It's a long way from Saudi Arabia to Europe, which sometimes makes you wonder whether information has been sent this way and somehow failed to arrive – for example, with the heavy-handed approach Saudi Arabia and its partners are taking towards Qatar. Is it possible that all rational explanations for this political course of action have vanished somewhere on the long road to Europe?
If only this were the case. Unfortunately, it's not. Wherever you search for them – in newspapers, including the Arabic-language press, on television or in conversations with colleagues from the region – no one can cite any sensible, comprehensible reasons for the blockade of the country and the accusations that have accompanied it.
In a glass house
Take the accusation that Qatar is supporting terrorism. This is absurd, given that it is being made by representatives of a country deemed to be one of the biggest – if not the biggest – sponsor of fundamentalist movements. While this does not refer to the government itself, there are several foundations active in Saudi Arabia that are reportedly promoting the kingdom's conservative – some would say reactionary – state religion of Wahhabism around the world. Indonesia and the Balkans are among the regions that have recently experienced the effects of this ideology.
As long as these funds keep on flowing, and as long as a religious fundamentalism that poisons people's hearts and minds is still being disseminated, Saudi Arabia should refrain from making accusations like these.
Attacks on pluralism
Almost more disgraceful is the demand for Al-Jazeera and other media supported by Qatari financiers to be shut down. You don't have to like Al-Jazeera. By having Yusuf al-Qaradawi on its Arabic program, for example, the broadcaster is giving a media platform to a talkshow host whose ideological mindset is, to put it mildly, not above reproach.
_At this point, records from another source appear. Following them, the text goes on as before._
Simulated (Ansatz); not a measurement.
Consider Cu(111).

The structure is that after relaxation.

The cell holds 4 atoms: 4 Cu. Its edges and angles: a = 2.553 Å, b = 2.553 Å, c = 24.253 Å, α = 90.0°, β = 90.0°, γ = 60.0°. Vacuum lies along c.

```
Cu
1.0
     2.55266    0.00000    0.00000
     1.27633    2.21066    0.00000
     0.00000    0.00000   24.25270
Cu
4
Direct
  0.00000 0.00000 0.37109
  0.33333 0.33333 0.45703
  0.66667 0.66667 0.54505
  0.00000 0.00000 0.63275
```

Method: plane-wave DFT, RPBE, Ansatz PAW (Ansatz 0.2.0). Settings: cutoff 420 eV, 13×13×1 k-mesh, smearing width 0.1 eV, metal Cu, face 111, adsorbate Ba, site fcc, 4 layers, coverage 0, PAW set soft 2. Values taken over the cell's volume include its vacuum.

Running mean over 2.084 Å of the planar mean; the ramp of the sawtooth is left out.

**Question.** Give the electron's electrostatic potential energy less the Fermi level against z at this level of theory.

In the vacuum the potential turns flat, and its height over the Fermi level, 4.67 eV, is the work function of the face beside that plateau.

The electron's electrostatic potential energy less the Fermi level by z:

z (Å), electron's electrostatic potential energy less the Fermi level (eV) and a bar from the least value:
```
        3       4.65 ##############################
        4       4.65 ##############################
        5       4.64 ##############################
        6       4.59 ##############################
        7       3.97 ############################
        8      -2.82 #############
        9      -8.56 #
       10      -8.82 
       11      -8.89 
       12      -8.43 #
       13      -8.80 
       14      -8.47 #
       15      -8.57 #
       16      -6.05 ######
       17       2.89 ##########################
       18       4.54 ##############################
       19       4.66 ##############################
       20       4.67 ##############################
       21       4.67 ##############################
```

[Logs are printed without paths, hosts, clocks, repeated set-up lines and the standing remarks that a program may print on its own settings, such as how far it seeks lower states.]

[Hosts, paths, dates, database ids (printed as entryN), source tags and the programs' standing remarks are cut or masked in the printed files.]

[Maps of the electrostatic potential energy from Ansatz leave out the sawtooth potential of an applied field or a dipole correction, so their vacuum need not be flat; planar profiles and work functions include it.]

But Al-Jazeera has other voices as part of its programming, too. It also presents other positions that are very far from the questionable pronouncements of bearded clerics. Its program is pluralistic and, above all, far removed from the Wahhabi voices, fierce men with their fatwas, and pious aphorisms coming out of Saudi Arabia.
Qatar is certainly not a human rights paradise, as is demonstrated by the emirate's treatment of its guest workers, the majority of whom are Asian. As elsewhere in the Gulf region, this treatment is shameful.
Nonetheless, some of the media outlets that Qatar finances, such as the relatively young newspaper Al araby al-jadeed, are a boon for the Arabic media landscape. Here, you can read voices you can follow; they present clear and comprehensible arguments, they develop and outline positions. You don't have to espouse them, but you can understand the content.
Respect for the audience
They demonstrate what should be self-evident in any medium: respect for the audience and for citizens' intellectual abilities. These voices, progressive in the best sense, are found in abundance in Al araby al-jadeed. And we must assume that, for precisely this reason, they don't go down well in political circles in Riyadh. Those who, in their own publications, write primarily about the blessings of faith in order to prevent readers from getting the stupid idea of forming their own opinion, cannot take much pleasure in newspapers that rely on the power of argument.
And this is why the conflict between Saudi Arabia and Qatar is far more than a neighborhood dispute on the Arabian peninsula. It concerns the fundamental principles of political culture, and therefore, ultimately, the political future of the region.
Do we continue to bet on the dominance of cynical autocrats, or on the power of a – one day – pluralistic, open Arabia? This is what is ultimately at stake in the Gulf confrontation. It should be obvious to European countries, not least in view of foreseeable migration flows, which side they should support.